Howard v. Horn
2014 U.S. Dist. LEXIS 156528
E.D. Pa.2014Background
- In 1989 Melvin Howard was convicted of first-degree murder; his death sentence was vacated in 2011 and he was resentenced to life without parole. The murder conviction rested largely on one eyewitness, Hezekiah Sermons.
- Howard filed a federal habeas petition raising nine claims; Magistrate Judge Sitarski recommended denial and the District Court adopted that R&R, overruling Howard’s objections to four claims (A, B, C, E).
- Claim A: ineffective assistance of trial counsel (IAC) for failing to investigate/present mental‑health and background evidence that Howard asserts would support lesser homicide defenses (provocation/heat of passion; diminished capacity; imperfect self‑defense).

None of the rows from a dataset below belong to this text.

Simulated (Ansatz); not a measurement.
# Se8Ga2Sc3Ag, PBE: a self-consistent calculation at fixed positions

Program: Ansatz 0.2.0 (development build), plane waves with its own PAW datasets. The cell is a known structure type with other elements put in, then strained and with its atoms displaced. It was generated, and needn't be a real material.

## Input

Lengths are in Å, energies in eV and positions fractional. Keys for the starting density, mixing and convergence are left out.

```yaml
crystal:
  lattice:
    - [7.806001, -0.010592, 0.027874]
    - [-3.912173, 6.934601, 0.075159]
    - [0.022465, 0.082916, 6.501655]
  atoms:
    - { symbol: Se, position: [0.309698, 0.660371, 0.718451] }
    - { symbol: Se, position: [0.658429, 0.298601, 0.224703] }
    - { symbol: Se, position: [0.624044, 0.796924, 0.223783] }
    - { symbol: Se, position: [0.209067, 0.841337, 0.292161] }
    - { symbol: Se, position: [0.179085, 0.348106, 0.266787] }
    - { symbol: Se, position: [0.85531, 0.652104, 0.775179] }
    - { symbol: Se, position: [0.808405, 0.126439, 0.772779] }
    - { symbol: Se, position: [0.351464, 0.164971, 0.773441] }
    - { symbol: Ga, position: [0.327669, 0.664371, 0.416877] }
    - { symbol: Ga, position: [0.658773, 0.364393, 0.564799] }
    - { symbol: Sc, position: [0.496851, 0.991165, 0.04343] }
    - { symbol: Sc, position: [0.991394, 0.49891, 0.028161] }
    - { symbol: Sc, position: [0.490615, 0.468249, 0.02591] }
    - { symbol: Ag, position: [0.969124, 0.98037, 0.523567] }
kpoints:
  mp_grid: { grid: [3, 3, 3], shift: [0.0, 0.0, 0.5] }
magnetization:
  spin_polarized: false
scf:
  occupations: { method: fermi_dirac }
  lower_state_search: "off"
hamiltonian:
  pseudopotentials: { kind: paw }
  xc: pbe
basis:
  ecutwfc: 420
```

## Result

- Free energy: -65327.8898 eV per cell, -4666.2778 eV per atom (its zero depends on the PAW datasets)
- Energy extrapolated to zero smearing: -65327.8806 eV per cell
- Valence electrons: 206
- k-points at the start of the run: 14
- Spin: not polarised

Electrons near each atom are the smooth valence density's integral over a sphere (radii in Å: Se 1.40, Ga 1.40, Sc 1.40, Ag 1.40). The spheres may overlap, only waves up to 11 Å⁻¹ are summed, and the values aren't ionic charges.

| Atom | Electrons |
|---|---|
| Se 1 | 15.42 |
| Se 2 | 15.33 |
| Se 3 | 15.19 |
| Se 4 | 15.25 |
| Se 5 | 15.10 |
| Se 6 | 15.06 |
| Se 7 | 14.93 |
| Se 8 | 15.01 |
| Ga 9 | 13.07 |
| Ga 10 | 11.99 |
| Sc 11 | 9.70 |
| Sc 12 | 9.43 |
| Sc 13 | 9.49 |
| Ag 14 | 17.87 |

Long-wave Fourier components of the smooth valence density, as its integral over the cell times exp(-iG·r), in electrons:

- Claim B: Batson challenge — Howard alleged the prosecutor used peremptory strikes discriminatorily and that trial/appellate counsel were ineffective for failing to press Batson objections.
- Claim C: prosecutorial misconduct in closing argument (various comments about witness military service, failure to call a witness, faulting defendant for not producing evidence, appeal to sympathy/public safety) and related IAC for not objecting.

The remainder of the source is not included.